The cow shot off down the railway platform as though it had been kicked. As unlikely as that was – India being the land of the sacred cow – the consequence of the mini stampede was, obviously, panic.

The bovine bulldozer – no recogniser of creed, class or caste – forced everybody out of its way. Young and old dived for cover. A representative of the Railway Protection Force saw the beast coming and helped himself to the safety of the open door of the Baroda Dairy Milk Bar, shattering bottles of local milk in his scramble. One of a group of migrant workers from Rajhastan failed to get out of the way and was lifted straight up into the air by the charging cow.

Two headloders (porters) with heavy packages on their heads, their crimson shirts drenched with sweat, swerved away from the cow. You could sense they’d done it before. The man I had just bought my boiled eggs from was neither as experienced nor as lucky. He saw the cow coming, tried to move his cart to the left and the cow, with the homing instincts of a heat-seeking missile, turned to its right.

Hordes of those sleeping rough on the platform were soon heading for the free boiled egg breakfasts that were rolling along platform one of Vadodara railway station – just as the Golden Temple main steam train which we were waiting for arrived. Indian railway stations are truly a world of their own.

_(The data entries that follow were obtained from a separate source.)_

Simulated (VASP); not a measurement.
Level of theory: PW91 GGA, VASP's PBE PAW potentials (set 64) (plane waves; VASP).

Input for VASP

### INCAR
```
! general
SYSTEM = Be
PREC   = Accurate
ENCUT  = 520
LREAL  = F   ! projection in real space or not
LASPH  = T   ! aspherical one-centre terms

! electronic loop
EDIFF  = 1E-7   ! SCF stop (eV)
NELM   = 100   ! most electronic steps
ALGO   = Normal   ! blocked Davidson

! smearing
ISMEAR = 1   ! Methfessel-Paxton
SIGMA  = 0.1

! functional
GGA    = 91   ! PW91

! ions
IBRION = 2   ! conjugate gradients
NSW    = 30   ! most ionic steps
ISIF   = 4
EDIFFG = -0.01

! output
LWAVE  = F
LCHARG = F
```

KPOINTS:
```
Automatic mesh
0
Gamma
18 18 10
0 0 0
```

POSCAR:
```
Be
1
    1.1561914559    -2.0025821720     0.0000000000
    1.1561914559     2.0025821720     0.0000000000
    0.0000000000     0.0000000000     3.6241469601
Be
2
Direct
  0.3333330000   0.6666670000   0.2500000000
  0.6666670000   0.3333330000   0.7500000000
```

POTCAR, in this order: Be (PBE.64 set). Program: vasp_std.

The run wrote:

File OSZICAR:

Leaving the UK when I did, in the aftermath of train crashes, chaotic timetables and long delays, listening to the BBC World Service give more than enough time to debates about the risk of rail travel in the UK and Europe, I decided to check out the fourth largest rail system in the world. India has over 60,000 km of rail tracks. On average, over 7000 trains per day run along those tracks, carrying nearly 11million people – just less than the population of London – to over 7000 stations. Vast numbers of people use the railways – and though they sometimes have a string-and-elastic-band feel about them, you generally get there safely and on time.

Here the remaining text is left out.